Profits for bigger banks expect to trump those of smaller lenders in H2

Tracy Li
Better asset quality and improved net interest margins will help achieve better performance
Tracy Li

China’s largest banks achieved higher profits and performed better overall than smaller lenders in the first half of the year, and experts say this trend will continue.

The four biggest state-owned banks enjoyed an overall net profit of 503.6 billion yuan (US$ 76.8billion) due to their better asset quality. Their  non-performing loan ratio also fell by the end of last year, with the Agriculture Bank of China recording the biggest drop of 19 basis points.

Their average NPL ratio declined to 1.66 percent, below the whole sector’s level of 1.74 percent, according to data released last month by the China Banking Regulatory Commission, the country's banking regulator.

The big four banks also benefited from improved net interest margins than their smaller counterparts. NIM — a key metric of banks' profitability — measures the difference between interest paid and interest received, adjusted relative to the amount of interest-generating assets.

Bank of China enjoyed a 8 basis point quarterly growth in NIM as of the end of June, with the remaining three state-owned banks all posting a 4 basis point growth over the first quarter.

Most of the eight joint stock commercial banks posted a lackluster performance compared with their state-owned rivals in the first half, affected by the de-leveraging campaign.

China Merchants Bank's net profit grew by double digits to 39.2 billion, while Huaxia Bank posted just 0.1 percent year-on-year growth.

The average NPL ratio for the mid-sized lenders stood at 1.72 percent, with Shanghai Pudong Development Bank having the highest at 2.09 percent.

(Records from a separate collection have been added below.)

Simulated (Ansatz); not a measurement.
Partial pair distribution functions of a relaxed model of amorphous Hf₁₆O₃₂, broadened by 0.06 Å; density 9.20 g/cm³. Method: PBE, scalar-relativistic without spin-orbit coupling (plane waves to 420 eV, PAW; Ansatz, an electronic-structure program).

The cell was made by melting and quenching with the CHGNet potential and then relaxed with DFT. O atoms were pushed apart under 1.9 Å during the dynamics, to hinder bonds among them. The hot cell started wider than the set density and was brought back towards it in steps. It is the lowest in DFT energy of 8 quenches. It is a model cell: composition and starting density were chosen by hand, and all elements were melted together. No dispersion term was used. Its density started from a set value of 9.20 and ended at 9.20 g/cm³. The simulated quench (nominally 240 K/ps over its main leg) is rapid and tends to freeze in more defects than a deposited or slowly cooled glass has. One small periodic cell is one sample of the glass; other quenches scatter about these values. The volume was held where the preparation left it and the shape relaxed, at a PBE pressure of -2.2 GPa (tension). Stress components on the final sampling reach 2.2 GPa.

Overall, the joint-stock banks saw their NIM fall by 2 basis points quarter on quarter. Huaxia Bank saw the sharpest quarter-on-quarter drop of NIM by 20 basis points, followed by Pingan Bank's 15 basis points, while the NIM for China Minsheng Bank and Industrial Bank was flat at 1.4 percent in the first quarter. Only SPDB and CMB saw a quarterly rise of their NIM by 10 and 1 basis points respectively.

Quite unlike their previous performance, some joint-equity players recorded a lower NIM than the biggest lenders by the end of June, said Sophie Jiang, Nomura's head of China and Hong Kong Banks Research.

The growth rate of assets and net profit of the mid-sized commercial lenders was slower than that of the big four banks in the first half.

The divergence has surfaced in the banking sector in the first half, with a clear disparity seen in the banks’ growth quality and NIM. This trend might continue if the regulators take further action in the second half, Jiang noted.

Financial deleveraging may weigh on banks’ short-term profitability, but the stability of the financial system will be strengthenedin the long run, Jiang said.